Thursday, April 29, 2010

Greenwald with a lot on his mind

Well, isn't that always the case with the former civil liberties litigator and liberal standard-bearer? I love reading Glenn's columns, verbose though he is, because he so clearly calls out inconsistencies and outright falsehoods in the statements of government, the press, and even what passes for the press these days (i.e., Fox News, Rush, WaPo, CNN).

Today's column finds Glenn wondering aloud what President Obama meant when he made this statement during an interview Wednesday evening aboard Air Force One:

It used to be that the notion of an activist judge was somebody who ignored the will of Congress, ignored democratic processes, and tried to impose judicial solutions on problems instead of letting the process work itself through politically. And in the '60s and '70s, the feeling was, is that liberals were guilty of that kind of approach.

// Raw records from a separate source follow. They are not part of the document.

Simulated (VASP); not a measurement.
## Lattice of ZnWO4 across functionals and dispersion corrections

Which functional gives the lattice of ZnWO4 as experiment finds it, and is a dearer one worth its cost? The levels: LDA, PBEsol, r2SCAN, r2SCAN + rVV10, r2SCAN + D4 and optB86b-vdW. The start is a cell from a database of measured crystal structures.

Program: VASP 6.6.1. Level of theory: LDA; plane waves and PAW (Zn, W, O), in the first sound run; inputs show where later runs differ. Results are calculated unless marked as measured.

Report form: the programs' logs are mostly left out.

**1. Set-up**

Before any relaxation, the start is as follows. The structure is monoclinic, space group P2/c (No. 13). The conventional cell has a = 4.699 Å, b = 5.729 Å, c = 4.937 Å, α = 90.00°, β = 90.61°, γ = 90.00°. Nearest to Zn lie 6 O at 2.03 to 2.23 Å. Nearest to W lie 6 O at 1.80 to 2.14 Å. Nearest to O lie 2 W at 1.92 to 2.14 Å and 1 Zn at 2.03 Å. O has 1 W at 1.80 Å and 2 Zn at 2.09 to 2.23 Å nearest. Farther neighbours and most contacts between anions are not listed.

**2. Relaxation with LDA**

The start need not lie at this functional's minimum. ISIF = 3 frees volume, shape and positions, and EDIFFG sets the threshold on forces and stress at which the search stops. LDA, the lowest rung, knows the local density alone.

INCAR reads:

What you're now seeing, I think, is a conservative jurisprudence that oftentimes makes the same error.


Glenn's emphasis. Glenn wondered if Obama actually believed that what the Warren and Burger courts of the '60s and '70s, which gave us so many landmark decisions (nicely detailed by Glenn), were activist courts going against the will of the people, Congress and the framers of the Constitution, or if Obama was simply calling out movement conservatives who on the Rehnquist and Roberts courts are doing what liberals would call activism (e.g., the Citizens United decision about allowing unlimited political contributions by corporations, giving them equal status as persons under the law).

I think judicial activism is to be expected when justices are appointed by the executive branch. No president wants to put a judge on the SCOTUS who does not reflect his/her particular ideological bent. John Paul Stevens, retiring this year, was appointed by a Republican president, but he is seen as the patriarch of liberalism on the court. That didn't go well for the GOP now, did it? So getting all worked up when the court, now comprised of a majority appointed by movement conservative presidents, exercises movement conservative jurisprudence seems a waste of time. Supreme Court decisions can be invalidated by legislation. Electing presidents who do not reflect the court's bias is also a good idea, particularly when justices get old (Reagan appointee Scalia is probably going to be the first of the wingnuts to go, but he wouldn't dare leave during a Democratic administration. One can only hope that God's wonderful timing and sense of irony show up).

Glenn continues at the bottom of his piece with an update (with no relevant link) about an article which contains an unattributed quote saying reporters privately accuse the Obama team of being less transparent than they promised when campaigning for office. Glenn complains that journalists ought not to make such comments in private, but in public, if they want to call themselves journalists. True dat. Isn't that their job, to call out those in authority? But not in this real world, when access to power trumps getting at the truth.